If I was pushed to describe this book in two words it would be uncomfortable and hopeful and the challenge of the book can be summed up by the words of Augustine which are quoted:
“Hope has two beautiful daughters; their names are anger and courage. Anger that things are the way they are, and courage to see that they do not remain as they are.”
I felt uncomfortable as I read, mainly because my own conscience was pricked. I have been guilty of believing that as a mixed race woman, I wasn’t complicit in racism, but what Ben does so beautifully in this book is confront false beliefs whilst pointing to the way forward full of hope. The way forward is based not on tokenism or shows of diversity; but the kind of radical inclusion that Jesus demonstrated throughout his ministry.
This has to begin with a recognition of how the church has been complicit not only in historic racism, but in perpetuating oppression; through whitewashing of biblical characters (spoiler – Jesus was middle eastern and therefore not white!) and conforming christianity to white culture, rather than allowing it to be a diverse, inclusive movement.
He also highlights and explains the difficulties many black christians face within white majority or white led churches:
“The paradox for some black people is this: loving Jesus and understanding his amazing grace is one thing; loving the church, with its complicated racial history can be problematic.”
How can church be a safe place when it’s been so complicit in causing pain?

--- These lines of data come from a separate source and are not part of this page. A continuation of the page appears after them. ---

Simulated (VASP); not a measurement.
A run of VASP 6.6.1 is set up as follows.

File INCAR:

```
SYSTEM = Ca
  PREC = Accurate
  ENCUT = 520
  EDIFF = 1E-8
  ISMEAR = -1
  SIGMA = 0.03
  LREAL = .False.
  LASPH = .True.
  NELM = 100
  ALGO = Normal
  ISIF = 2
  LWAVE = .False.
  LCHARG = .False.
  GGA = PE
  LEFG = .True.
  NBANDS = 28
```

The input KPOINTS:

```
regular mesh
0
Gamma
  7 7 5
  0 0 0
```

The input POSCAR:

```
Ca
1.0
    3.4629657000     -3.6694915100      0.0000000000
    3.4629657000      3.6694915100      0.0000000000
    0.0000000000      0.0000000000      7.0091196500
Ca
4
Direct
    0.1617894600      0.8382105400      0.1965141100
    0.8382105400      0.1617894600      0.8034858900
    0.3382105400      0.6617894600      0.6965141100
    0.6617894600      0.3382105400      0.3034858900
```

The best parts of “We Need to Talk About Race” are those which present how we can best serve those in minority communities – from ensuring that our leadership reflects our desire for inclusiveness (rather than having a token minority to salve our consciences), to not expecting people to leave their own cultures at the door and conform to how ‘we’ do church.
As the church, we must challenge racism in our pews and communities, because if we remain silent, we are perpetuating injustice that has been present for hundreds of years.
We have a lot of work to do, and Ben’s book is a brilliant starting point and manifesto should be on your summer reading list.